Parents, You Choose the Scare
Happy almost Halloween, folks! To get you in the mood, I’m doing a review of that campy classic, Goosebumps, which this year turns twenty years old! I call for a Goosebumps margarita party next year. Who’s with me? For more on the series, see the official Goosebumps website.
THE DEFENDANT: Goosebumps (series), R. L. Stine
THE VERDICT: Goosebumps books are no stranger to the ALA’s Most Frequently Challenged Books List, coming in at #15 in the 90s and #94 in the 00s.
THE CHARGES: Some school districts took issue with the content of individual books, some with the entire series. The reasons for banning the books vary from them being too frightening for children to dealing with complex relationships or teenage conflicts to their alleged satanic/occult content. Some have even gone so far as to accuse Goosebumps of being a gateway drug to “more graphic and perverse books“. You know how it is, you’re at a sleepover, someone starts passing around the Goosebumps, next thing you know you’re strung out on Stephen King and smuggling Anne Rice novels across the border in exchange for some primo uncut Poe.

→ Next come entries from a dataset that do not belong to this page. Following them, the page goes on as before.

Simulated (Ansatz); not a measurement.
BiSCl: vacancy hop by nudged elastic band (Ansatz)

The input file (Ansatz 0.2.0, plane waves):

THE REVIEW: There is no denying the popularity of Goosebumps. The long-running series was nothing short of a phenomenon (and is still being published today). It dominated the best-seller lists, was translated into numerous languages, and sparked multiple spin-offs and a similarly long-running television show (also still in production today).
Nearly every child of the 90s remembers the books, whether they eagerly devoured them at home or borrowed beat-up copies from the dusty bookshelves in the back of the classroom. Goosebumps was a fixture in many a school library and in the early 90s served as Scholastic’s cash cow. It was even the best-selling children’s series of all time, until dethroned by a young Mr. Potter.
However, Goosebumps is one of those things that matters more as a shared cultural experience than for its literary merits. It, like The Boxcar Children and The Baby-Sitters Club, or Nancy Drew and The Hardy Boys before them, was a staple of our childhood. The books are familiar and serve as a way to connect with strangers over a collective rite of passage. These are the memories that we hold on to and have in common.
Goosebumps is no grand literary achievement. The books are formulaic and campy. Yet they know what they are and there is no shame in that. There has always been a place for pulp fiction and penny dreadfuls. Long have adults and children alike sought the titillating entertainment of a scary story full of the bizarre, the thrilling, and the spooky.
These books are so popular because they are fun. Many parents rejoiced in that, as it got their children to willingly, even enthusiastically, read. Perhaps the series encouraged literacy, yet even if those children did not go on to have a lifelong love of reading, fun has its own merit.
THE DEFENSE: Beyond a mistrust of giant, tropical flora and a love-hate relationship with choose-your-own-adventure books, I can promise that Goosebumps did not scar me for life or hook me on the occult. These books may not be literary gems, but they are harmless camp. Banning them from schools does nothing but limit access to popular books in an age when getting kids to read may be the biggest challenge parents and teachers face. Literacy ftw!
Maybe a kid will get a nightmare or two. Guess what? They’re kids. That’s what they do. That’s what humans do.
The enduring popularity of horror, be it ghost story told around the fire or big-budget thriller, proves that humans love to be scared. We ride roller coasters; we go on haunted walking tours; we read Dracula; and we flock to such tourist meccas as Salem, Whitechapel, or Transylvania. The desire, the need, to be scared is part of the universal human experience. It has been with us since first we conjured demons and phantoms around the fire and it shows no signs of going anywhere.
Kids are going to try and scare each other or themselves, whether they read a scary book, terrify each other via masks or creepy cardboard cutouts at sleepovers, or sneak a peek at an R-rated movie. Besides, in the age of 24 hour news, BitTorrent, and smart phones, I promise kids are exposed to scarier things than Goosebumps on a regular basis. To all the parents out there: if the worst thing you catch your kid doing is reading Goosebumps under the covers with a flashlight, I’d say you’re doing alright.